Julian Foad wrote on Fri, Sep 30, 2011 at 10:40:31 +0100:
>     I think teaching "svn blame" to view the old repo would be harder:
> it would require more intrusive code changes in svn_client_blame().
> It's not theoretically difficult to do, of course, but perhaps the
> code-to-value ratio would not be worth having in libsvn_client ... hmm,
> unless we re-architect the blame code so that it's fed diffs from the
> client layer instead of fetching them itself, then it could be done
> really cleanly.  The output format would just need a minor tweak to
> distinguish old from new revs.
> 

How?

Perhaps some sort of N-ary identifier --- "%d.%d" % (repos_number,
revision-number) for the chain case, or "%s.%d" % (repos_path_from_root,
revision-number) for the tree case.

>     I think teaching "svn diff" to do general cross-repo diffs would not
> be feasible with the current diff implementation.  However, one of my

Why?  If old-repos@rHEAD == new-repos@r0, then you could construct
a delta between old-repos@rM and new-repos@rN by combining the deltas
[rM, rHEAD] and [r0, rN], which then would allow the diff...?

> goals is to generalize the diff code further so it could support such
> things (cross-repo, unversioned local tree, etc.).  That would be useful
> in theory, but in practice I can't see it really being used very often
> in this start-again scenario.  But any single-rev diff is easily
> supported because the cut-over revision is present in both repos.  (We
> can assume that the tree in old@OLD_HEAD is identical to new@1.)  So
> maybe we'd want to make single-rev diffs and all same-repo diffs easier
> by tweaking "svn diff" to follow the specified path back into a revision
> in the old repo, a bit like what I said above for "svn log", if some
> special switch is specified.
> 
>     Any other commands or work flows that might be really useful?  I
> wouldn't dream of trying to make "svn up" go back to the old repo, that
> would certainly be over the top.  And I wouldn't expect "svn cat", "svn

Yeah, probably overkill, especially in the mixed-revisions case.  (We
could somehow signal, via the UUIDs, that the two repositories are
related... but whatever; that's Future Work.)

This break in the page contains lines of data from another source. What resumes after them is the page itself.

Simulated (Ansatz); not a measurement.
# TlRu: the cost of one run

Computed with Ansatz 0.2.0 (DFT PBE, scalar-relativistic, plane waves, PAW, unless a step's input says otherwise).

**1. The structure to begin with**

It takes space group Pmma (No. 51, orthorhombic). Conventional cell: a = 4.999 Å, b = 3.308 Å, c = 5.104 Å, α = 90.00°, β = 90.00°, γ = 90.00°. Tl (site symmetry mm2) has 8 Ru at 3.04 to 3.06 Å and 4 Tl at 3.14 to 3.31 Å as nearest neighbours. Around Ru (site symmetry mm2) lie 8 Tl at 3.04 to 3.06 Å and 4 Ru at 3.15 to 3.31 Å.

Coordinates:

You mention using 'svn up' for backdating.  What about using it for
updating?  i.e., in a working copy of the 'old' repository, to make 'svn
up' print an advisory message saying "Oops; the history has been
restarted; checkout a new working copy from %s" % URL?

> proplist" etc. to be worth bothering with, unless all such simple
> read-only commands get the same functionality "for free".
> 
> 
> Mad or genius?  (And I know it wouldn't be worth bothering in a small

Yes :-)

> repository; let's assume it's a big and busy project with lots of
> interesting history.)
> 
> - Julian
> 
> 
> [1] I'm just making up numbers here; I don't know what sort of numbers
> the customer that brought up this idea has.